> but that's a matter of convention & taste, with no bearing on the correctness ...

tagrun · on May 4, 2022

Unlike the example in the link you give, η isn't a generic random name like a,x that can mean anything. If you ever read a paper on stochastic gradient optimization, you'd know that η means learning rate in the context.

It is bikeshedding because it is analogous to insisting that using "angle" instead of "θ", or "radius" instead of "r" in a 2D geometry library is superior and takes your code from being a lackluster to something that shines (in the words of the original author), while not having anything useful to say anything about the mathematical/technical aspects of the code itself.

Here is the definition of bikeshedding:

> The term was coined as a metaphor to illuminate Parkinson’s Law of Triviality. Parkinson observed that a committee whose job is to approve plans for a nuclear power plant may spend the majority of its time on relatively unimportant but easy-to-grasp issues, such as what materials to use for the staff bikeshed, while neglecting the design of the power plant itself, which is far more important but also far more difficult to criticize constructively. It was popularized in the Berkeley Software Distribution community by Poul-Henning Kamp[1] and has spread from there to the software industry at large.

from https://en.wiktionary.org/wiki/bikeshedding

00ajcr · on May 4, 2022

My interpretation of the point in the blog post was that explicitly spelling out variable names makes APIs and the underlying code much more accessible to a wider audience.

Sure, there'll be a subset of users of these libraries that have read ML/textbooks and are familiar with what η means in this context.

Today, many (most?) users of ML libraries will probably not know what η means without looking it up. Adhering to mathematical notation puts up an unnecessary barrier to using the API/code and ultimately limits wider engagement/collaboration.

To attract a bigger slice of the ML community, choosing names that the ML hobbyyist can read, understand and use without pause is the better path forward.

tagrun · on May 4, 2022

You are saying most people don't know what η in that context means (=people who likely haven't read a book or a paper on stochastic gradient, and don't know how it actually works), but they would somehow magically figure out what it actually does if we call it "learning_rate" in ASCII letters. How does that work?

FYI, the documentation of the function https://fluxml.ai/Flux.jl/stable/training/optimisers/ explicitly says it is learning rate:

> Learning rate (η): Amount by which gradients are discounted before updating the weights.

so this is already explicit to anyone who reads the documentation. The quibble in the post is about the named parameter.

jstx1 · on May 4, 2022

> How does that work?

You can look up "learning rate" much easier than to look up "what is this Greek letter on my screen" followed by "what is the use of this Greek letter in my context" and only then followed by searching for "learning rate"

More importantly, it's possible to know what a learning rate is without knowing what Greek letter it's commonly denoted as. Especially since mathematical notation is so inconsistent across authors. I want less ambiguity in code, not more. Explicit is better than implicit.

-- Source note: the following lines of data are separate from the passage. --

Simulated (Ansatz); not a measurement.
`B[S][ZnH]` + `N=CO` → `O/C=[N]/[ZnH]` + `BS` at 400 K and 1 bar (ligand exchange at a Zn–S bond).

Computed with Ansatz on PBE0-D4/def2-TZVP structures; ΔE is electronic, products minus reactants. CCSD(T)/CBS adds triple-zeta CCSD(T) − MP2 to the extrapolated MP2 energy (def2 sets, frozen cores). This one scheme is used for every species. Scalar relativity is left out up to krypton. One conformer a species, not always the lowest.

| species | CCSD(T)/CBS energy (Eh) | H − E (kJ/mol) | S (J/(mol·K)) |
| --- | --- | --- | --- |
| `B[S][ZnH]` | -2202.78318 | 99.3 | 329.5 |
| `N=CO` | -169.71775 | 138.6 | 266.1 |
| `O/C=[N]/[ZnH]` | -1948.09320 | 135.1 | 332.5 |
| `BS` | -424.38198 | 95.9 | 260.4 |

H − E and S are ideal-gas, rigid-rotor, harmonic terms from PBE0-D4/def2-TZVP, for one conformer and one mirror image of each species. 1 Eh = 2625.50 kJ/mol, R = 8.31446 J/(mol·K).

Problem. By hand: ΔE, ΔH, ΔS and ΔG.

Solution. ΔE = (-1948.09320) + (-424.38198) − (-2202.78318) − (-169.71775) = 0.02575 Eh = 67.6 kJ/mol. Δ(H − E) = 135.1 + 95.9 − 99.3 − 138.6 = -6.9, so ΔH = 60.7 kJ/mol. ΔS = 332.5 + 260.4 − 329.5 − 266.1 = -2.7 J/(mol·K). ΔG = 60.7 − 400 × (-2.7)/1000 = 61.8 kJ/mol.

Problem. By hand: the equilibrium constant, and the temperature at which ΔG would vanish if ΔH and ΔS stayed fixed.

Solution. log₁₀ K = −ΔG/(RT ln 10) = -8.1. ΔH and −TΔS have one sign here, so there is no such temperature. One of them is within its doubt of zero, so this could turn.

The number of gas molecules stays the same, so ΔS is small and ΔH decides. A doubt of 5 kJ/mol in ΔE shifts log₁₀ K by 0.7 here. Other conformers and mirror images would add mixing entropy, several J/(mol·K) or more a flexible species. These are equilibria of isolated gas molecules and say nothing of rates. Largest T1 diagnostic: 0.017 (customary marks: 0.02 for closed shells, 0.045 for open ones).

Mathematical notation is notorious for being an absolute mess of inconsistencies. Who in their right mind looked at it and went "yep, I want more of this in my source code".

mattkrause · on May 5, 2022

This depends a lot on the target audience for your code.

For research-focused code, it is likely that whatever you're implementing was initially described in terms of mathematical notation (e.g., in a paper or book). It can be helpful to have variables that unambiguously match that canonical source. In fact, a lot of my Julia code has docstrings containing references/links to the original paper and a comment noting that it uses the notation therein.

This sidesteps the problem where textual descriptions like `learning_rate` can sometimes be ambiguous: is it the original learning rate, or perhaps the current rate after applying some sort of schedule or decay? I think the Flux documentation is pretty close to ideal, in that it's got a symbol you can match against equations (though no reference to them) as well as text that you can search to learn more.

tagrun · on May 4, 2022

You are not answering the (rhetorical) question that you quoted, and the answer to your response is already in the paragraph that followed it:

As I said, the necessary keywords for Googling it, along with a brief description is already present in the documentation.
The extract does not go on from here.